I smiled, mumbled something about being Marne, and sat down. She didn’t smile. She had another sip of wine and widened her eyes a little to acknowledge that she was actually my date and not some psychic who could divine names on cue. She didn’t seem excited to meet me, or even happy to be in a tapas bar with a possible ‘awesome new friend’ but I was giddy and didn’t care. I was at a tapas bar with a girl in my age bracket who was not just pretty, but who bore an uncanny resemblance to one of my exes that I had been somewhat entranced with earlier in my lifetime.

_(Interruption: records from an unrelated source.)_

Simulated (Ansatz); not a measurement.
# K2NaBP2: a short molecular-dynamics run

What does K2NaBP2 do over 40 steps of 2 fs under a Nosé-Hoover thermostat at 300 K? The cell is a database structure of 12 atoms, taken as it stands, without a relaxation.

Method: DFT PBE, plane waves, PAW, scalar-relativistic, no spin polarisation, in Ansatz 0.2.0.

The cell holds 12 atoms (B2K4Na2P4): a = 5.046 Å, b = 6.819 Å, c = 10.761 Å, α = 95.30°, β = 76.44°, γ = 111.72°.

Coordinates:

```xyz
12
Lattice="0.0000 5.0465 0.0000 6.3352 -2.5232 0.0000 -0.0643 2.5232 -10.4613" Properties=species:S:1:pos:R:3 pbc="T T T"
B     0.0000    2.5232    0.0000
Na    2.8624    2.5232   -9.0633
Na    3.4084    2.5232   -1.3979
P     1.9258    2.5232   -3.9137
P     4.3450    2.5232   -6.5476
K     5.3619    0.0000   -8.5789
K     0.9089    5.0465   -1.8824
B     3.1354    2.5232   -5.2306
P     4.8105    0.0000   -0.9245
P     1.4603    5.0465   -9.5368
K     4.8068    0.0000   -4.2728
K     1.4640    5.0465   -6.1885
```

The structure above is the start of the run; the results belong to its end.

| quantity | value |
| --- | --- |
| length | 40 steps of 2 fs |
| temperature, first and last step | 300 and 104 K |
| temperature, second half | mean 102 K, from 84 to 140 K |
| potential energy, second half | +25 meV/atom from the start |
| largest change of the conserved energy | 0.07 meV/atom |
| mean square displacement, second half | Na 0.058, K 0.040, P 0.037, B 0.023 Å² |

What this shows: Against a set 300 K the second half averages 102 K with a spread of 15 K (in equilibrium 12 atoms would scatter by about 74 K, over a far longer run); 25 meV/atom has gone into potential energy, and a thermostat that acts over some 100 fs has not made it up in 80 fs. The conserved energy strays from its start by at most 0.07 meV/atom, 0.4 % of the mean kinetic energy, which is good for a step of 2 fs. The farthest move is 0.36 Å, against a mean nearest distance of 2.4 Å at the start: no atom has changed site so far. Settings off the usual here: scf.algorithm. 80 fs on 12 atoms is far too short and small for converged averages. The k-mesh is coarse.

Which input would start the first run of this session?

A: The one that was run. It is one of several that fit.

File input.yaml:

…This was like finding an unopened candy bar wrapped in hundred dollar bills lying in the sreet. Except for her seeming a little disinterested and morose (which I was happily willing to overlook), this was like Christmas.
It is probably definitely not in my best interest to post photos of people I have dated on the internet without their permission, but to prove that I do not have bad taste (and to break up all this text with a pretty pretty picture), here is an elusive, artsy photograph of the ex in question:

This is who I thought about when I sat down to eat with this stranger. The ex had a face that was very nice to look at. She had round, serious eyes, a round, button nose, and a round mouth. She had rosy cheeks, a bashful smile, and she laughed a lot. She was kind. You know how a patch of sunlight will mosy across your bedroom or your living room, and you can stretch out in it for awhile and soak up the sun’s warmth? Being around her was a lot like that. The split was amicable and without drama, thus it was exciting, rather than gut-wrenching, to meet her doppleganger. My mind took off in a hundred directions at once. I felt like a pinball machine. For a few minutes, I felt like I had found the last golden ticket. I think this is what everyone feels like when they go out on a blind date with someone cute, though, so maybe this wasn’t anything special.
I was thinking how similar my date resembled this woman while we went through the get to know you routine:
I asked “What’s your job like?” as I examined her hair: the texture, the cut, the way the uber-slutty lighting cast shadows across her face.
I told her “My other dates have been…interesting” as I studied her face, how her features were more angular, the skin lighter, her smile wider (she did eventually smile).
While we ordered (patatas bravas, almendras, an egg/potato tortilla, and beets with bleu cheese and nuts), I stared at her red coat, the same one my ex used to wear, the one in the blurry photo.
Her mood improved, or she wasn’t negative at all and I just thought she was, because we ended up happily eating together for well over two hours. We started at Ocho and worked our way through four tapas, all of which ranged from average to almost lovely. I think tapas are slowly becoming my favorite food because you can graze on a million different things and I have an obsession with tiny versions of life-sized objects (a love of dollhouses was irrevocably beaten into me at an early age, and i’ve spiraled downward ever since). Also, my favorite cookbook has a recipe for cherry tomatoes stuffed with warm tuna salad; if I were food, this would be it, and I am forever indebted to the inventors of the concept of tapas for creating a cuisine that would encourage folks to stuff cherry tomatoes with anything.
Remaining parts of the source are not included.